A Romantic New Clothing Line With Hidden Quirks


In February, the designer Meruert Tolegen made her New York Fashion Week debut in the midst of a winter storm. As snow fell outside the windows of her chosen venue, a former shopping arcade in Chinatown, models walked in fittingly romantic clothes, including a Pierrot-inspired black silk dress with beaded flowers; an ivory smocked, embroidered-lace dress with panniers; and an enveloping white satin puffer coat with a dainty floral print. Emphasizing the moment’s synergy were the show notes, which included a passage from the Belgian writer Paul Willems’s 1983 story collection, “The Cathedral of Mist.” An excerpt: “The sound of our voices changed and bent, too, beneath the whiteness, while the flakes piled on our clothes and hats.”

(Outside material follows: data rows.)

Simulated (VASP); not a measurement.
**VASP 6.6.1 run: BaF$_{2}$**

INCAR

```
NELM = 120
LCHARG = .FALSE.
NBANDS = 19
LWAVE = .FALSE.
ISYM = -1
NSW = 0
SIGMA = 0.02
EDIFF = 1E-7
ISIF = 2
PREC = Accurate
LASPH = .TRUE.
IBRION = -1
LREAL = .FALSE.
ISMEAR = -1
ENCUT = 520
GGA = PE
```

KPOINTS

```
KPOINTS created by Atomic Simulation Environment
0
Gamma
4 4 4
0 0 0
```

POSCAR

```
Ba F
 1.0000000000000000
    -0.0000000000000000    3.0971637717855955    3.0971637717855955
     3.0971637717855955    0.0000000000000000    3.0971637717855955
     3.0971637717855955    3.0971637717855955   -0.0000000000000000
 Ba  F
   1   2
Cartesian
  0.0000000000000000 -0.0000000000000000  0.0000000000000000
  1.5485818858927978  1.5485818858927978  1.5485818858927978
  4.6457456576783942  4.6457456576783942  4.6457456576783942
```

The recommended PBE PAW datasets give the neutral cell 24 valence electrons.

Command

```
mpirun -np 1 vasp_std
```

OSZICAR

It was a notably serene show, and one that announced the arrival of a new talent. Tolegen, 32, who previously showed collections in Paris, makes personality-suffused clothes rich in both trimmings and technical skill. And, though her work has hints of the antique — “When I say I like vintage, I mean the 1800s,” she says — it also feels modern and fresh. Her namesake brand was born out of La Petite Anaïs, an online children’s clothing retailer that Tolegen, who’d begun her career as a scientific researcher, launched in 2019. Soon after, she added an in-house line of her own designs; among the current offerings are a jacquard coat with a Peter Pan collar and a motif of strawberry vines, and a pink lace dress with a rosebud-strewn yoke. Having decided she might like to wear something similar, she started posting women’s looks on Instagram in 2020, though her love of beauty and craftsmanship was established long before.

Until settling with her family in the San Francisco Bay Area at age 10, Tolegen grew up in Almaty, the largest city in Kazakhstan, and spent much of her time at her grandparents’ house, which had a yellow facade and a wraparound garden she’d help her grandmother tend. “At night, these big beetles, maybe two inches wide and all green and blue and pink, would gather around the lights,” she recalls. During the colder months, she’d knit and crochet with her grandmother, surrounded by the rugs and pottery that Tolegen’s grandfather had picked up on his travels. At the top of the house was a cupola, whose interior, with its low table and myriad korpe — hand-stitched patchwork tapestries — resembled a yurt and, whenever Tolegen felt upset or otherwise moved, she’d climb the staircase to the dome and draw pictures of the Trans-Ili Alatau mountains, which border the city to the south.

Her women’s line started as its own art project: “I kind of just made what was inside my head,” she says, adding that it has since become more wearable. The voluminous but lightweight Pierrot dress, for instance, is an update of one of her earliest designs, originally made from a prohibitively heavy velvet. Her clothes, which are hand-knit and -embellished in New York, where she’s lived since 2013, have also become more grown up. “When you have a child you’re dressing, they have this cuteness about them and you want some of that cuteness yourself, but a little bit of that has faded away,” says Tolegen, whose daughter, Anaïs, is now 7. “Being a mother was such a big part of my identity, but now I’m coming back to myself and rediscovering who I am.”

One way Tolegen cuts the sweetness is with sharp tailoring. “Let’s say you’re wearing one of the dresses with the floral print and the lace and the bows, but then you pair it with what almost looks like a tail coat,” says the designer, who also combines sensibilities within individual pieces, like a pleated twill skirt with a flash of lace that interrupts the garment’s clean lines. “I know it’s just one skirt, but I think it really gets at the notion of a woman being both strong and soft,” she says.

But Tolegen’s vision extends beyond a single gender — she challenged herself by showing a few men’s looks in February — and her line’s admirers aren’t limited by age, either. When the designer held a presentation in her home country last year, her grandmother’s cousin, who is in her early 80s, arrived in one of the brand’s pieces, a satin coat splashed with images of fruit, flowers and rabbits. What Tolegen’s fans share, in her eyes, is an artistic streak, and perhaps a sense of humor — because she enjoys a bit of whimsical irreverence. The dainty print on the puffer coat, for example, features ghostly figures flying through ranunculus in the nude, and a print from last season incorporates creatures that are part-woman and part-swan. “It’s almost like a secret,” she says. “If you really look, you’ll see it. Otherwise, it just seems like a cute floral print with ladies in dresses.”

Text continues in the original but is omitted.